Tropic Sprockets / Finding Carlos
By Ian Brockway
“Finding Carlos” by director Lance McDaniel is a well-intentioned hip hop dance film based on the RACE production of the Nutcracker.
Unfortunately, the self-conscious preachiness of the narrative undermines its message. Instead of an authentic coming-of-age film, it feels like a soap opera outlined in graffiti.
Carlos (Maximus White) is a young teen troubled by his mother who is in rehab. His father is absent and he is raised by his relatives,who don’t understand him. Carlos has a chip on his shoulder. He hates authority but wants to dance. He spends his days skating through the park.
Through his grandfather, he re-connects with his estranged dad (Michael Andreus).
Dad wants to put on a version of the Nutcracker with a hip hop slant. He takes his son along to different dance groups. Meanwhile Carlos’ mom is in rehab chewing the scenes.
What we see is several dance segments, needlessly accompanied by kitschy reaction shots. One with a Native American group break dancing is well done and fun in keeping with the genre, but another is cringe-worthy, showing an octogenarian group performing moves as one dancer collides with another.

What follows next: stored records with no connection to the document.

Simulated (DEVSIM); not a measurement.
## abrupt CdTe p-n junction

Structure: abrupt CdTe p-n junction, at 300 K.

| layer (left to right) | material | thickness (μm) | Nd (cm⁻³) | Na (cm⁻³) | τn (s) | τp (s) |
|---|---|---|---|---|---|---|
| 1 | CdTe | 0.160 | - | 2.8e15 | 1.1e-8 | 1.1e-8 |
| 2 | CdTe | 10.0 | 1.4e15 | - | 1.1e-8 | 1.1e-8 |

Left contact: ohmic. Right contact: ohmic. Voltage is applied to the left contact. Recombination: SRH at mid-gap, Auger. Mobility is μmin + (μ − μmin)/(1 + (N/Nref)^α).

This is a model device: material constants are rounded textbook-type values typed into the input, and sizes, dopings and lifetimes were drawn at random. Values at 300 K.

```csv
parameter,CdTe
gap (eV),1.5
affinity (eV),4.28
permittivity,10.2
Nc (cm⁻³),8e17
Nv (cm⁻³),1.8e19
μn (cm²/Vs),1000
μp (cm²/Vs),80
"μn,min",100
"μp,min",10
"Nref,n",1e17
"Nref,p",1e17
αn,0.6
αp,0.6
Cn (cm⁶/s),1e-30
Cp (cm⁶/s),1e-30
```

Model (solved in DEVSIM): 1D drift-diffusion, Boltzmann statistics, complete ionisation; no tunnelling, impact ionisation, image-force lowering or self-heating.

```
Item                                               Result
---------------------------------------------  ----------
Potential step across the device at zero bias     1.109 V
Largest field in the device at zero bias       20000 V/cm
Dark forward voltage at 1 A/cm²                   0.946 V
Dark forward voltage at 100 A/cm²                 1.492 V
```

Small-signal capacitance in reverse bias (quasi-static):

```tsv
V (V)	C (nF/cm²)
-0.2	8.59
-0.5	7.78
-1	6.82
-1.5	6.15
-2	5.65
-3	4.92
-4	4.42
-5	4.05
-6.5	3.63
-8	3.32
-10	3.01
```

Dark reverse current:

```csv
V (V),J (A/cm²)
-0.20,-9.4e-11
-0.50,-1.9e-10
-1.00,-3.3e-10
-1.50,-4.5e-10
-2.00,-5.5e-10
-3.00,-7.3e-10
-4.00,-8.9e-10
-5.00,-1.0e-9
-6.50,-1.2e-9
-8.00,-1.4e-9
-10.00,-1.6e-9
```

Overall the segments feel like 1980s (or 1970s) music videos with not much going on. Some of the dancing is entertaining but the weird moments tend to spoil the lot. A few interludes have the performers merely stepping about in hip hop poses as they make overdone faces.
The actors appear to merely read lines of dialogue and Maximus White is charming, so much so that his hangdog and surly manner feels hammy and misplaced. The angry young kid story is the stuff of melodrama. The cinematography is arresting, featuring vibrant colors and graffiti, of course.
If this had been interspersed with some wit, “Finding Carlos” might have been a cult film of sorts on par with Joel Silberg’s unapologetically silly but amusing “Breakin” (1984), but the acting and momentum is so ho hum here it falls, if not fails, however well intended.
At the end, one is preached to with titles in big block type and it is off-putting. One wonders if this is meant for children. Whatever the case, some subtlety would serve the film well.
This story is in dire need of humor and jokes. Sadly, the only real rolling here will be done with the eyes. As is, “Finding Carlos” is a gesture without much verve or motion, the very elements that make the hip hop movement so compelling.